In the latest episode of Michigan Radio’s That’s What They Say, Rebecca Kruth, host, and Anne Curzan, linguist, talk about “the reason is because.” Citing the Merriam-Webster Dictionary of English Usage as an authority, Curzan says that this construction is “fine.” The word because, she says, reminds the reader that an explanation is coming. I would think that the words the reason is are reminder enough, even if other words fall between reason and is.
A point that Curzan doesn’t mention: MWDEU argues against the charge that “the reason is because” is redundant by pointing out that because here need not mean “for the reason that.” No, MWDEU says, because here can mean “the fact that.” Which would make “the reason is because” the equivalent of “the reason is the fact that.” But if that’s the case, it’s simpler and more graceful to say “the reason is that.”
In Garner’s Modern English Usage, Bryan Garner offers a markedly different take on “the reason is because.” While MWDEU cites many well-known writers who have used this construction (Francis Bacon, Jonathan Swift, Robert Frost, Ernest Hemingway, P.G. Wodehouse, Groucho Marx, and others), GMEU uses the Google Ngram Viewer get a sense of contemporary usage, with “reason is that” significantly outnumbering “reason is because” in print. In the GMEU Language-Change Index, “the reason is because” falls into Stage Four: “Ubiquitous but . . . .” And Garner quotes a withering assessment:
This construction is loose because reason implies because and vice versa. Robert W. Burchfield, the distinguished OED lexicographer, put it well: “Though often defended by modern grammarians, the type ‘the reason . . . is because’ (instead of ‘the reason . . . is that’) aches with redundancy, and is still as inadmissible in Standard English as it was when H.W. Fowler objected to it in 1926.” Points of View 116 (1992).Garner, as you can already guess, recommends replacing because with that.

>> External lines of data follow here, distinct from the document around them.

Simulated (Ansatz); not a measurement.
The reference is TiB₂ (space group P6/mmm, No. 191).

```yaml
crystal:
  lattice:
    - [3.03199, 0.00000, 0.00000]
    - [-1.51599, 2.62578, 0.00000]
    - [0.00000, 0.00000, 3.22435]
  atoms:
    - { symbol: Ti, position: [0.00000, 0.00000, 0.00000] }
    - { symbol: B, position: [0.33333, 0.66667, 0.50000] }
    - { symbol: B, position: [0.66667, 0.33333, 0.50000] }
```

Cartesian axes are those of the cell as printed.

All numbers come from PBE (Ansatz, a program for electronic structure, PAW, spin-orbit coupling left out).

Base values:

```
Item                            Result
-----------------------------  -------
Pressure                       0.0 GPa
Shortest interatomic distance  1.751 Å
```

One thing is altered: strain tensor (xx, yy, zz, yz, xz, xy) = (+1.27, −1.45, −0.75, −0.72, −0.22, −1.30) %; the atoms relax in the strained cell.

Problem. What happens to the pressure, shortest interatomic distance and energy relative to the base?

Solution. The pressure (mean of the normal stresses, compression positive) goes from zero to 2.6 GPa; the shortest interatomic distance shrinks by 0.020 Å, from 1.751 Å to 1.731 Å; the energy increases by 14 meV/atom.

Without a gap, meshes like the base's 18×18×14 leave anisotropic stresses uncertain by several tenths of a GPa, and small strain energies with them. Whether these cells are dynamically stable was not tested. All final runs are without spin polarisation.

Recommending that a writer stick with “the reason is because” if it feels “natural” and “sounds good,” as Curzan does, is decidely unhelpful. If “the reason is because” is far less common in writing, if it’s likely to stand out to many a reader as a known redundancy, it’s in a writer’s interest to change because to that. It doesn’t matter what Robert Frost did. Or Jane Austen.
That’s What They Say is fun when Kruth and Curzan investigate idioms and word meanings. But I’d check the feature’s advice about usage before going along.
comments: 2
Ours is not to reason why,
The reason is because we do or die...
...or something...
Or — the reason why is because I said so. (Include needless words!)